What Are Mutual Funds?

If the thought of strategically investing your money for retirement sends you into cold sweats, you are not alone. There are many different investment options available, all of which carry their own benefits and drawbacks. Which is the best choice for your savings?

Mutual funds are some of the most popular and common investment tools, but it’s important to understand exactly how mutual funds work before you make your final investment decisions.

What Is a Mutual Fund?

A mutual fund is an investment that pools together the money of many different investors. Some investors might commit $5,000 while others commit $50,000. The total sum of money is invested in securities like stocks, bonds, and other assets that offer returns. You can control how your money is invested by selecting a specific type of mutual funds, such as an international stock mutual fund or bond mutual fund.

Professional money managers operate mutual funds and allocate the funds strategically to produce gains and income for all of the investors. The more you invest, the more you earn or lose based on your mutual fund’s overall performance.

How You Earn Money From a Mutual Fund

There are three different ways you may earn a return from your mutual fund investment:

First, you earn income from the dividends of stock and interest on bonds held in your mutual fund’s portfolio. It’s your choice to reinvest these earnings or receive a check for the distributions at the end of the year.

Second, you earn income any time your mutual fund secures capital gains by selling securities that have increased in price.

Third, you can earn income if your mutual fund holdings increase in price but aren’t sold by the fund manager. This makes it possible for you to sell your mutual fund shares at a higher price than you purchased them, resulting in a profit.

Different Types of Mutual Funds

Think of investing in a mutual fund like buying a car. Do you want a conservative sedan, luxurious SUV, or sports car that always drives in the fast lane? You can choose your level of risk by strategically selecting your mutual fund investment.

Low-Risk: Growth and Income
The most conservative mutual funds offer lower but steadier returns by investing in stocks from big companies like Apple and Microsoft. These large-cap funds are often used to create a stable investment foundation.

Middle of the Road
Growth “mid-cap” mutual funds use medium to large companies that are still growing. You’ll experience more market ups and downs with this type of mutual fund, but in the long run, they are known for returning higher returns.

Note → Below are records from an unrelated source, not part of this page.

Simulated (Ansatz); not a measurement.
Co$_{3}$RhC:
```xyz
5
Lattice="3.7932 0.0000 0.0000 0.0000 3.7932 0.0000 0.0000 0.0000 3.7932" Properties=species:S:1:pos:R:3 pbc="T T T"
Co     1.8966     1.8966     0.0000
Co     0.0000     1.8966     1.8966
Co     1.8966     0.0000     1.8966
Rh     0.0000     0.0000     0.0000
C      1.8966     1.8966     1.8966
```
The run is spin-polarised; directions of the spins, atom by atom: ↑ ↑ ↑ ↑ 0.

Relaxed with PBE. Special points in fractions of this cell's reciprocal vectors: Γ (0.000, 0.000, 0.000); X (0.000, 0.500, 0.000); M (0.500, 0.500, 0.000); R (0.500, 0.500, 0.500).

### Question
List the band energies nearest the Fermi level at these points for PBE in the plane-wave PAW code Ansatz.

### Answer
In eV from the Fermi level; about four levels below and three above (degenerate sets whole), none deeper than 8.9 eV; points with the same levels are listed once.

Higher Risk: Aggressive Growth
Small-cap funds are the fast sports cars of the investing world. They come with high risks but offer higher rewards as a result. You can expect to find stocks from newer companies with excellent potential, like small tech start-ups and larger companies in emerging markets

International
As the name suggests, international mutual funds take a global investment approach. This doesn’t mean that you won’t recognize your investments. Even American household brands like Gerber, Frigidaire, and Trader Joe’s are foreign-owned businesses! International mutual funds give you the opportunity to benefit from the success of these corporate giants.

Starting a Mutual Fund

You wouldn’t buy the first car you see on the lot, so you shouldn’t invest in the first mutual fund you find, either. Since mutual funds always involve fees, it’s important to understand which expenses you’ll endure and how they’ll affect your profits.

To decide if a certain mutual fund is a safe place to invest your money, consider these factors:

  • What is the fund’s 10-20 year history?
  • How does the fund’s performance compare to others?
  • What fees are required?
  • What’s the minimum investment required to get started?
  • How are the funds taxed?

Some mutual funds allow investors with as little as $100, but a minimum investment of $2,500 is most common. Work with a financial professional to select a mutual fund that meets your investment needs and goals without placing your savings at unnecessary risk.